And I don't get why everyone here is saying stuff like "it's a recipe for disaster". You don't know me. If she turns me down, I will take it like a man, and move on with my life. And I am not going to then just ignore this girl forever. I can live with the fact that she likes me, just not in a romantic, relationshippy way. I will go find someone else.

 

All good.

 

Hugh, you seem like a good guy. If you just be a little more assertive with your language and actions -- using words like date and making romantic interest clear, attempting some sort of a move, etc -- I think you will be better off; if not with this girl, then with another.

 

Just don't overthink it!

Posted
Well, that kind of response makes me think I wouldn't even want to be friends with you. :cool:

 

you don't want to be friends with this girl you're not-chasing either. you want to f*ck her brains out and be on the receiving end of many blowjobs in your near future.

 

but you're not going to get any of that.

  • Author
Posted
A wednesday night invite to a sunday night date... NO

 

I hope you read this, if its to late and she said no ask her out again today for tonight or tomorrow night... or Friday night if none of those work.

 

Don't be so intent on getting her back to you place. I mean if you do get her back to your place a lot can happen... but you need to make the moves. You know hold her hand... touch her arm... kiss her on the lips not the cheek.

 

Sunday night is just a bad night for Dating. Its so far away. If things go well on a date tonight you can ask her out again for sunday night if there is something special about that.

 

Ask her out in person if you can. Obviously phone is fine if you can't. Also if you get a date with her tonight don't let it end with out making moves and trying to set up another date.

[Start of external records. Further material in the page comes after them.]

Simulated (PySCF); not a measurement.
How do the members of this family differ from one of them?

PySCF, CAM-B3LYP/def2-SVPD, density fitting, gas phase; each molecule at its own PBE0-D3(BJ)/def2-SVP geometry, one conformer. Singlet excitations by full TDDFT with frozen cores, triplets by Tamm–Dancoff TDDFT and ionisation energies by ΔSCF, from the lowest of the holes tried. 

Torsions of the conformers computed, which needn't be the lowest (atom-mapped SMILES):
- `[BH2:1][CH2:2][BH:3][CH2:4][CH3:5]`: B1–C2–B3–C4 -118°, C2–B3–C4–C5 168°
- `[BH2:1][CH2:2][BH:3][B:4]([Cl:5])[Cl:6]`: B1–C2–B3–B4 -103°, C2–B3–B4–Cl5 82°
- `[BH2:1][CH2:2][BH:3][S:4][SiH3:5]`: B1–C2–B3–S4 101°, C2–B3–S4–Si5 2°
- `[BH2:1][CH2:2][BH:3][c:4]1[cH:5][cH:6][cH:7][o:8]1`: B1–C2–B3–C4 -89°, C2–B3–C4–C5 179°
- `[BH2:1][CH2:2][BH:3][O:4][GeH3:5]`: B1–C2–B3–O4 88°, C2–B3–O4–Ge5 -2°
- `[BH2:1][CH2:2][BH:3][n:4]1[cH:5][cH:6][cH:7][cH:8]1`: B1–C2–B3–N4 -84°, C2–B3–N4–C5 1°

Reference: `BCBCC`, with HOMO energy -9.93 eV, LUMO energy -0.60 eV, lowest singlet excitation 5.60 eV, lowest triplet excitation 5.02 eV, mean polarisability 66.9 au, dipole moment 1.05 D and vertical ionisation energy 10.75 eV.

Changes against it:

I will be calling her tonight. It would be too awkward for both of us if I did it during work.

 

When I ask her, I will ask her what her schedule is for the weekend. That way, it shows I have an idea of WHEN to go, but I am also flexible if she has plans for one of those nights already.

 

At this point, I am done looking for advice. I have heard about 20 different opinions on what I should do next, but it's time for me to just do it and get it done.

  • Like 1
Posted (edited)

I'll call her tomorrow night. A Wednesday night invite to a Sunday night date? I don't see anything wrong with that.

Well, I do. Friday and Saturday are the date nights, not Sunday. Asking her out for Sunday is a mixed signal that will only confuse her. Do you want to make a clear move or not?

Edited by PlumPrincess
  • Author
Posted

The reasoning behind Sunday is, the show we watched together is on that night. She hasn't seen last weeks episode yet, so I thought she would like to catch up on it. Alright then, I will ask her if Saturday night works.

Posted
No. Although I am going out with a friend of mine on Friday night to try and FIND some prospects.

 

And I don't get why everyone here is saying stuff like "it's a recipe for disaster". You don't know me. If she turns me down, I will take it like a man, and move on with my life. And I am not going to then just ignore this girl forever. I can live with the fact that she likes me, just not in a romantic, relationshippy way. I will go find someone else.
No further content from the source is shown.